What was the most interesting fact that you learned while writing Leah’s Choice?
Probably the details about life in an Amish school were the most fascinating to me. I knew, generally, something about the curriculum and the Amish philosophy of education, but I was surprised to find how involved parents and indeed, the whole community, are in the school...doing the painting and upkeep, helping with various projects, finding ways to raise money to provide what the schools need. It really is a community effort.
How many books will be in the Pleasant Valley Series?
Three books in the series are complete. Rachel’s Garden will be out in March and, as I mentioned, Anna’s Return will be out in June. I’ve recently contracted with Berkley on three more books in the series, which will be out in 2011 and 2012.
What are some of the challenges you face as an author?
I’m finding that the balancing act between doing the actual writing and doing all of the other things involved in publishing is a challenge. For instance, I respond to every letter I receive, and right now the stack of letters on the table next to my chair is getting very high! I think that organizing the work so that I can do the actual writing first is crucial to having a career as an author.
What aspects of being a writer do you enjoy the most?
I love the moment at which it’s time to start working on a new book, as the characters begin to come alive in my mind and I can hear their voices in my head. Only writers can really be happy about the voices in our heads!
What is your writing style? (Do you outline? Write “by-the-seat-of-your-pants? Or somewhere in-between?)
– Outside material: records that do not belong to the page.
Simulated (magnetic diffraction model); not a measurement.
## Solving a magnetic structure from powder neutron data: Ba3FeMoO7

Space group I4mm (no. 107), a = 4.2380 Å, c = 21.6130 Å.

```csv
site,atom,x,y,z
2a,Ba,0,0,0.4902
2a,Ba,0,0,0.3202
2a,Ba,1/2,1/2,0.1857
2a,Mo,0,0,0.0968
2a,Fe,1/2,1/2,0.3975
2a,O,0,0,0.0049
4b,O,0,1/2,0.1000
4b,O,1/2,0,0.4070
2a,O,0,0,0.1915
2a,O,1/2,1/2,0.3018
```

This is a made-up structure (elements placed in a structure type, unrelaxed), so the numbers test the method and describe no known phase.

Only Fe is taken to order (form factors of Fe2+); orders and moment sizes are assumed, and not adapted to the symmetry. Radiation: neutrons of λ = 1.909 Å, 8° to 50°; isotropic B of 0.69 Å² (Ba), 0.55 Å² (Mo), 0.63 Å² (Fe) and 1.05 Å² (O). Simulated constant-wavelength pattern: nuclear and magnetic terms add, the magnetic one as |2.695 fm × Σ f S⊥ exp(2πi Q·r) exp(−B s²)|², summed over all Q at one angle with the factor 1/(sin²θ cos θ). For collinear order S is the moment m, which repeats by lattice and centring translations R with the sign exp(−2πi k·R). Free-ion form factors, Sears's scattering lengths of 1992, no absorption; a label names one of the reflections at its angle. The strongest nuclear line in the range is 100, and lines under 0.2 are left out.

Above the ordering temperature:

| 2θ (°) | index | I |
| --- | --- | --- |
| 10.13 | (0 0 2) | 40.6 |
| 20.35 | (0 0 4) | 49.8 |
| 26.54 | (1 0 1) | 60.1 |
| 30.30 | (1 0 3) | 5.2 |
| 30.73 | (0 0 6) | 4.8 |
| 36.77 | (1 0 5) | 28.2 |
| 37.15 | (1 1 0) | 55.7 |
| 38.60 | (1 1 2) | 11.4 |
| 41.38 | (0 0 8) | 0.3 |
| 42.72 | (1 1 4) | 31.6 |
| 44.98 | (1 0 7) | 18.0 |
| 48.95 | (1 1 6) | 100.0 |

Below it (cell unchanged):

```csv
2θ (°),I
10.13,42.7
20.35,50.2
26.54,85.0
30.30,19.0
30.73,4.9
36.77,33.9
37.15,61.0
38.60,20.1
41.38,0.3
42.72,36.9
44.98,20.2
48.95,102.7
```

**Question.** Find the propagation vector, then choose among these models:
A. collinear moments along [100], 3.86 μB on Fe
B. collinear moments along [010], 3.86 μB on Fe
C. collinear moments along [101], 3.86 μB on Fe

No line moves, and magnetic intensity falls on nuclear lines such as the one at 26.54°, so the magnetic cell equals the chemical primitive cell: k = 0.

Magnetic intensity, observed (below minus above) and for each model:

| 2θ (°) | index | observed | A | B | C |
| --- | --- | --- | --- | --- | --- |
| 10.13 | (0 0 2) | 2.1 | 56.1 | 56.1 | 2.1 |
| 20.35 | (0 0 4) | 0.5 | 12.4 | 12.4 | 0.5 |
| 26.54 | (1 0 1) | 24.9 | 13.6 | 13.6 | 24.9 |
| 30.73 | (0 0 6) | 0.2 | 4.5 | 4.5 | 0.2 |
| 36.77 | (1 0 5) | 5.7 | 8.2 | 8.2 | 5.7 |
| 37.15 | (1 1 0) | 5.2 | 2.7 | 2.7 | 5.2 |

I tend to be a pretty organized person, and I have a process that seems to work well for me, although I’d be the first to say that it’s not for everyone. I have a spiral notebook for each book, and I begin by writing down everything I know about that initial story idea. As I jot down notes, one thing always leads to another, and before I know it, I’ve worked out the characters’ story arcs, the setting, and I’ve begun to sketch out the plot. Then I begin writing a lengthy story outline. When I start hearing the characters’ voices and seeing the opening scene in my mind, I know it’s time to start the actual writing. I tend to write a first draft as quickly as possible, then going back to rewrite and polish.